[jboss-jira] [JBoss JIRA] Closed: (JGRP-481) Send replenishments sooner: after min_credits bytes have been received *not* after max_credits - min_credits have been received

Bela Ban (JIRA) jira-events at lists.jboss.org
Wed Apr 18 12:52:30 EDT 2007


     [ http://jira.jboss.com/jira/browse/JGRP-481?page=all ]

Bela Ban closed JGRP-481.
-------------------------

    Resolution: Won't Fix

The whole point of SFC is that we do block. Frequent short blockings reduce the message loss rate, therefore lead to fewer retransmissions. If we introduced min_credits, we'd be more or less the same as FC.
In 2.6 and later, we need to see whether FC or SFC gets better performance with multi-core nodes in a fast/low-latency network, and pick the faster protocol as default flow control.

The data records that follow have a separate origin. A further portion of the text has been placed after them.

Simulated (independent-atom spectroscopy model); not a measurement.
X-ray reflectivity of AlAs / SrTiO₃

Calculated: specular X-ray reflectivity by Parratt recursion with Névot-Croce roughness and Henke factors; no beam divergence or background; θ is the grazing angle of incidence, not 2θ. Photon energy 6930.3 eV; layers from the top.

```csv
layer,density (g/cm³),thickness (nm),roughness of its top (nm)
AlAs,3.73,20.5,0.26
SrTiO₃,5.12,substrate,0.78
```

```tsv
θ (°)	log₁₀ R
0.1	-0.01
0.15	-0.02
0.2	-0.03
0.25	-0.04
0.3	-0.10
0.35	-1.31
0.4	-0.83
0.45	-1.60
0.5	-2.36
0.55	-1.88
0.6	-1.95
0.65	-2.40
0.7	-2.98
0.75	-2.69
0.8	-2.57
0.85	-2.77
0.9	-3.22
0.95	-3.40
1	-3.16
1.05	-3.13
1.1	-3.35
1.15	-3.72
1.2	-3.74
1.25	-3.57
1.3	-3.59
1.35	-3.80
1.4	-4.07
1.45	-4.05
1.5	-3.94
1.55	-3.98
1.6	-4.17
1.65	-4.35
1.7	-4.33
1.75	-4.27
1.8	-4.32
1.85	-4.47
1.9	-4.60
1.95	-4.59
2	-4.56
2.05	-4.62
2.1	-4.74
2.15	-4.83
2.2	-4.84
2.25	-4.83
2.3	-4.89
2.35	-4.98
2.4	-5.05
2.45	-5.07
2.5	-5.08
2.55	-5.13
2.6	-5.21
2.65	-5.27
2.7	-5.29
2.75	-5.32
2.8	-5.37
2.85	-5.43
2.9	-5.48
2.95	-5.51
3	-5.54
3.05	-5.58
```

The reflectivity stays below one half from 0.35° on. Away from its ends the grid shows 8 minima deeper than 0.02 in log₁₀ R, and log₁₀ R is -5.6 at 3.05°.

> Send replenishments sooner: after min_credits bytes have been received *not* after max_credits - min_credits have been received
> -------------------------------------------------------------------------------------------------------------------------------
>
>                 Key: JGRP-481
>                 URL: http://jira.jboss.com/jira/browse/JGRP-481
>             Project: JGroups
>          Issue Type: Sub-task
>    Affects Versions: 2.4.1 SP1
>            Reporter: Bela Ban
>         Assigned To: Bela Ban
>             Fix For: 2.5
>
>
> 2) #1 alone will hurt performance in a steady-state system. If A and B are sending messages to each other, with a config of max_credits = 1,000,000 and min_credits=100,000, B will send A 900,000 credits when it has read that many. It will take a while for the credit replenishment to reach A (since B is also sending), so A will send 100,000 more and begin blocking. It will then get the 900,000 credit replenishment, send 900,000 and begin blocking again. Under the old system it would have gotten 1,000,000 bytes -- now it only gets 900,000.
> Solution to that is to change the meaning of min_credits. Currently, receiver sends credit when it has received_bytes >= (max_credits - min_credits). If min_credits is 100,000, credits will only be sent when the sender is almost out. The standard value of min_threshold=0.10 is very conservative, but was needed because the more frequently replenishment messages with no set number of bytes get sent, the more likely the sender is to get too many credits and OOME.
> If credit replenishment messages only give the number of bytes the receiver has read, then there is no OOME risk. Therefore, sending replenishment messages frequently makes sense. So, I propose the receiver should send credit when received_bytes >= min_credits, rather than the current approach of sending when received_bytes >= max_credit - min_credit.